The A3’s GNSS system can also be optionally upgraded to DJI Real-Time Kinematic technology, offering centimeter-accurate positioning to allow for complex maneuvers in an industrial setting and so that cinematic shots can be precisely replicated. The RTK technology can also withstand magnetic interference.
 
The M600 supports the DJI GO app, which includes a live video feed, battery and redundancy status, transmission strength and other data to keep the user informed of flight status at all times. The app also provides access to aperture, shutter speed, photo and video capture on any Zenmuse X-series camera, plus remote focus on the Zenmuse X5 and X5R cameras.
 
The M600 is a top-quality development platform, compatible with the DJI Onboard Software Development Kit and Mobile SDK to work with different industrial applications. It has dual parallel CAN and API ports for connecting DJI devices, including the Guidance sensor system, RTK GPS units or third-party components.
 
The M600’s retail price, including the integrated A3 flight controller with Lightbridge 2 and a full set of batteries, is 5.299 Euro.
 
Works Seamlessly with Ronin-MX
 
When paired with the new DJI Ronin-MX, the M600 offers best-in-class three-axis aerial video stabilization. The latest in the Ronin line is also the most-versatile, working both on the ground and in the air with minimal setup.
 
The Ronin-MX works perfectly with the M600, as a fully integrated system that includes the A3 flight controller, Lightbridge 2 transmission system and gimbal in the air. It’s the first universal aerial gimbal DJI has made that communicates with the onboard DJI flight controller.
 
It’s fully compatible with a rich selection of DJI accessories for long-distance focus and aperture control and features remote start/stop controls and video transmission. The Ronin-MX is built for convenient, handheld use, but it also has multiple operation modes, including underslung, upright and briefcase. Apart from the M600, it’s also compatible with video cranes.
 
“For film directors, the M600 is a game-changer. There are other options out there, but none that integrate a top-class flight controller, video-transmission system like Lightbridge 2 and support for a wide range of cameras and gimbals,” said DJI Executive Creative Director Sheldon Schwartz. “If you go with the new Ronin-MX on the M600, you’ll be surprised at how easy it is to get unparalleled stability and cinematic-quality shots.”
 
The Ronin-MX has a built-in, independent IMU module, a Bluetooth module and a 2.4GHz receiver. It operates through the DJI GO app and has settings for SmoothTrack and gimbal-tuning for various cameras, including some of the RED series, DSLRs and other professional camera. It also operates in multiple modes, including aerial and car mount.
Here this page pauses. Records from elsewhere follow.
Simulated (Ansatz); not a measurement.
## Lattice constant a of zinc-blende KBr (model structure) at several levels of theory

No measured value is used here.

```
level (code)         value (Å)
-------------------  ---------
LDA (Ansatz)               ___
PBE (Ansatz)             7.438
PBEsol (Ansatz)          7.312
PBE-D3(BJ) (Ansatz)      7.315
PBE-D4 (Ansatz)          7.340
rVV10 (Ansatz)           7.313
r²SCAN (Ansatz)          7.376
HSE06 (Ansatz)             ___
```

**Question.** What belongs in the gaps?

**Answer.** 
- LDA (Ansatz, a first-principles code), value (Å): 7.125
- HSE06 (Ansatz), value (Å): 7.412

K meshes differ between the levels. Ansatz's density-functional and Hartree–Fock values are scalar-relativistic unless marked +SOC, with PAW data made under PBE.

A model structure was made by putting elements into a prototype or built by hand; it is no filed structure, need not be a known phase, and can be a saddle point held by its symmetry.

                                                                                                                                                
Mounted on the M600, the Ronin-MX’s CANBUS port allows all flight controller data to pass through to the Ronin-MX, meaning the gimbal is positionally aware and able to keep the horizon level. The Ronin-MX can pan 360 degrees, tilt +45 to -135 degrees and has redundant slip rings, offering enhanced reliability for operators. With an optional accessory, the Ronin-MX can transmit video real-time from a mounted camera, making full use of the M600’s Lightbridge 2 capabilities. It will also be compatible with the DJI Focus, through a wireless adapter mounted to the Focus remote.
 

The Ronin-MX is powered by a 4S Ronin-M battery. Third-party cameras mounted on the Ronin MX can be powered by an optional onboard DJI battery.
 
The Ronin MX is compatible with a wide range of cameras from Arri, Black Magic, Canon, Panasonic, RED, Sony and Nikon. Its maximum load weight is around 4.5 kilograms.
 
The Ronin MX retails for 1.799 Euro. Bundled with the M600 and integrated A3 flight controller and Lightbridge 2, it will sell for 6.799 Euro.